Example 31 includes the subject matter of any of examples 27-30, and wherein the plurality of transistors are part of a structure having a plurality of power stages including at least one 1-transistor stack, at least one 2-transistor stack, and at least one 3-transistor stack.

Example 32 includes the subject matter of any of examples 27-31, and wherein the first control circuit includes a first analog difference amplifier having an input coupled to the output supply node and an output coupled to an input of a first analog to digital converter (ADC).

Example 33 includes the subject matter of any of examples 27-32, and wherein the first analog difference amplifier input is coupled to the output supply node through a sense circuit.

Example 34 includes the subject matter of any of examples 27-33, and wherein the second control circuit includes a second analog difference amplifier having an input coupled to the output supply node and an output coupled to an input of a second analog to digital converter (ADC).

Example 35 includes the subject matter of any of examples 27-34, and wherein the second analog difference amplifier input is coupled to the output supply node through a second sense circuit.

Example 36 includes the subject matter of any of examples 27-35, and wherein the first difference amplifier has first circuit structure to operate on voltages within a first range, and the second difference amplifier has second circuit structure to operate on voltages within a second range that is at least 50% different from the first range.

Example 37 includes the subject matter of any of examples 27-36, and wherein the first range has a lower limit above 500 mV, and the second range has an upper limit below 500 mV.

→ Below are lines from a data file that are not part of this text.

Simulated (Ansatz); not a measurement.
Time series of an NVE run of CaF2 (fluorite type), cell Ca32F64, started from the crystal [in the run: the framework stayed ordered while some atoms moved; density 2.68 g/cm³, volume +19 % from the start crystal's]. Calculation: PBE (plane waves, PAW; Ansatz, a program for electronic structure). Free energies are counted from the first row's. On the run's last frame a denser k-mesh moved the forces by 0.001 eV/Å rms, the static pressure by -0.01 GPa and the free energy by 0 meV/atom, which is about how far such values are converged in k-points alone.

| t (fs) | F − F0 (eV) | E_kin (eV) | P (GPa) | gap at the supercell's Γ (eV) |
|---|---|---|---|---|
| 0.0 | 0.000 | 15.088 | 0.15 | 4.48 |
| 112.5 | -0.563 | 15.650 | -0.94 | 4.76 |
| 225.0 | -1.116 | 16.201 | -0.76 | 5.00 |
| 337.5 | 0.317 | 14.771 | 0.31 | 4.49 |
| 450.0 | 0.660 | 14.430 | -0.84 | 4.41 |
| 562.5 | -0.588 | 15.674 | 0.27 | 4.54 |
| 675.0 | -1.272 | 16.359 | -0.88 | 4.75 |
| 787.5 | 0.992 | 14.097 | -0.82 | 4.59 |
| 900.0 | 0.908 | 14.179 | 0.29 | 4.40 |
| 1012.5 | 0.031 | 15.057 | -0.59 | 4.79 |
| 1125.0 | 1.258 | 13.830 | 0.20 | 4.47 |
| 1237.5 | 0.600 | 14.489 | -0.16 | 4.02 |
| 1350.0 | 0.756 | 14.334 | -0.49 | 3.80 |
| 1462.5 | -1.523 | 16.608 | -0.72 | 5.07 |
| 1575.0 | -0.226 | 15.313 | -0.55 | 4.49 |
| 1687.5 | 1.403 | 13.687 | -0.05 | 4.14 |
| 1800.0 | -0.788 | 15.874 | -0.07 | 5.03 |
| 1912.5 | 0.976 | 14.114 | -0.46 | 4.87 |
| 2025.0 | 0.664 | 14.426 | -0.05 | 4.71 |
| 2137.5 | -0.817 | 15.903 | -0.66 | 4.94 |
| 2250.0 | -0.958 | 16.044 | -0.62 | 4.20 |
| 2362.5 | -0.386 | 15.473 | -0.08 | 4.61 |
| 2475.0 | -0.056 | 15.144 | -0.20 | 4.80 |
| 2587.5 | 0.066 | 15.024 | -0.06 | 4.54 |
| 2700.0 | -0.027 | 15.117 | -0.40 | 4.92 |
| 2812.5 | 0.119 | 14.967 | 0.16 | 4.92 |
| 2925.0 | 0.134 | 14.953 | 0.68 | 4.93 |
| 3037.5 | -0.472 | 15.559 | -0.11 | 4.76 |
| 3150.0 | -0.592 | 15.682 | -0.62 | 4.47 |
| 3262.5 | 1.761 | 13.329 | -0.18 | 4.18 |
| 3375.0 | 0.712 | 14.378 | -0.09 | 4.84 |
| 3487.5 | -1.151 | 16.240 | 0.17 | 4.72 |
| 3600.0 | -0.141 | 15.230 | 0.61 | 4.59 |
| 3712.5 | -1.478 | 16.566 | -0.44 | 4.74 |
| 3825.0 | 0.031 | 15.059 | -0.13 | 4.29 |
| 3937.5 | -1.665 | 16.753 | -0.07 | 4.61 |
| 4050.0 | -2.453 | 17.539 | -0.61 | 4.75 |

Example 38 includes the subject matter of any of examples 27-37, and further includes a multiplexer to switch control of the plurality of transistors between the first and second control circuits.

Reference in the specification to “an embodiment,” “one embodiment,” “some embodiments,” or “other embodiments” means that a particular feature, structure, or characteristic described in connection with the embodiments is included in at least some embodiments, but not necessarily all embodiments. The various appearances of “an embodiment,” “one embodiment,” or “some embodiments” are not necessarily all referring to the same embodiments. If the specification states a component, feature, structure, or characteristic “may,” “might,” or “could” be included, that particular component, feature, structure, or characteristic is not required to be included.

Throughout the specification, and in the claims, the term “connected” means a direct connection, such as electrical, mechanical, or magnetic connection between the things that are connected, without any intermediary devices.

The term “coupled” means a direct or indirect connection, such as a direct electrical, mechanical, or magnetic connection between the things that are connected or an indirect connection, through one or more passive or active intermediary devices.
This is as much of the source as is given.